Rarely are growers in the northern Corn Belt able to plant corn during optimal conditions. Proper soil temperature is more often a pipe dream than reality. Instead, planting dates are often determined by workload and field conditions. And that can result in cold stress and poor plant emergence.
According to experts at Pioneer Hi-Bred International, the optimal temperature for corn emergence is somewhere between 80 degrees F and 90 degrees F. Corn emerges more slowly in lower temperatures, and is effectively halted around 50 degrees F to 55 degrees F.
The degree of stress, and potential damage from it, is largely determined by soil and water temperature during imbibition and seedling emergence, explains Dan Wiersma, Pioneer Hi-Bred International field sales agronomist. “For successful emergence to occur, all parts of the shoot must work together to push the coleoptile above the soil surface and allow the first leaf to unfurl. Damage to any of the plant structures will likely result in loss of stand and likely yield.”
That means that you need to manage risk from cold stress and minimize seed exposure to adverse environments.

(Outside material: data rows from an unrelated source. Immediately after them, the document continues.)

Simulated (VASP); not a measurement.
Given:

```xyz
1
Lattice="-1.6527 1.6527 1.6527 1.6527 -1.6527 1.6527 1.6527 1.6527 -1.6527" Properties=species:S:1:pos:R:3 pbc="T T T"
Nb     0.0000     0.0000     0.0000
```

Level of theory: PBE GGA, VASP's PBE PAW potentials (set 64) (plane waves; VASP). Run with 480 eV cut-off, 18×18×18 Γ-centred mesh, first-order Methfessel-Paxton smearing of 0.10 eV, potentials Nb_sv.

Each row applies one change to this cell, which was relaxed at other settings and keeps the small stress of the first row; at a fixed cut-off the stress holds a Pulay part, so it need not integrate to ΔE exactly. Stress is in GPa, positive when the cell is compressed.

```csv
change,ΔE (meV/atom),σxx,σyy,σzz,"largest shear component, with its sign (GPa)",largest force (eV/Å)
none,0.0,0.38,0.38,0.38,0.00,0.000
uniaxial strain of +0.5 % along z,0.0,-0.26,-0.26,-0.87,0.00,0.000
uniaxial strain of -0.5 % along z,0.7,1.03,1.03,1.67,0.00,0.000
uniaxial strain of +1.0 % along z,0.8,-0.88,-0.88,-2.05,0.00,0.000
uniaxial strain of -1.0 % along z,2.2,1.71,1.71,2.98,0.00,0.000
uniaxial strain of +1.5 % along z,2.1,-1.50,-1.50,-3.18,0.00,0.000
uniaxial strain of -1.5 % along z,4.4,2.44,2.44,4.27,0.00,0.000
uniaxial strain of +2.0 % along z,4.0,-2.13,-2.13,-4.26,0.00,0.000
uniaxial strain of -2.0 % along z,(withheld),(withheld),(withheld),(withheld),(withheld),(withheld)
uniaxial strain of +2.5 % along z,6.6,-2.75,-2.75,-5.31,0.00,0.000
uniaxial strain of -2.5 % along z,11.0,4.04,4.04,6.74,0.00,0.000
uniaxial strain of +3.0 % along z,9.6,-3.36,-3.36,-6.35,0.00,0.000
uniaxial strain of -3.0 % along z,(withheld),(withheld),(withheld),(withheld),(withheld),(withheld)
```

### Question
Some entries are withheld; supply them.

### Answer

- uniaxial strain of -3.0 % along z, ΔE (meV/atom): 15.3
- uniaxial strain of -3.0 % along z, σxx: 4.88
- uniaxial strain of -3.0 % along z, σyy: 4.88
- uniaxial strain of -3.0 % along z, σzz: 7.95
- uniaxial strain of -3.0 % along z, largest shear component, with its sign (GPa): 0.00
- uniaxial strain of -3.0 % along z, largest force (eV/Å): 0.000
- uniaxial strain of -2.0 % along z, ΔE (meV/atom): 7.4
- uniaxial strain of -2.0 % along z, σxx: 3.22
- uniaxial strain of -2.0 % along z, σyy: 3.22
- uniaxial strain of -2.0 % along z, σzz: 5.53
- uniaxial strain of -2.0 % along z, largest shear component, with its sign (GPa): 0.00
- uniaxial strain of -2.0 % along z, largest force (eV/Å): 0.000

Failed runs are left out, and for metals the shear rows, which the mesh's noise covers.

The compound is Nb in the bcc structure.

Therefore, when you decide to plant has the biggest impact on stand establishment. The risk of damage to emergence is greatest if the crop is planted into very cold soil or if planting is followed by severe cold weather.
So, for example, if a cold spell is predicted after you’ve decided to plant, plant fields with better drainage and the least amount of residue first. This helps promote soil warming and should help plant emergence, says Wiersma.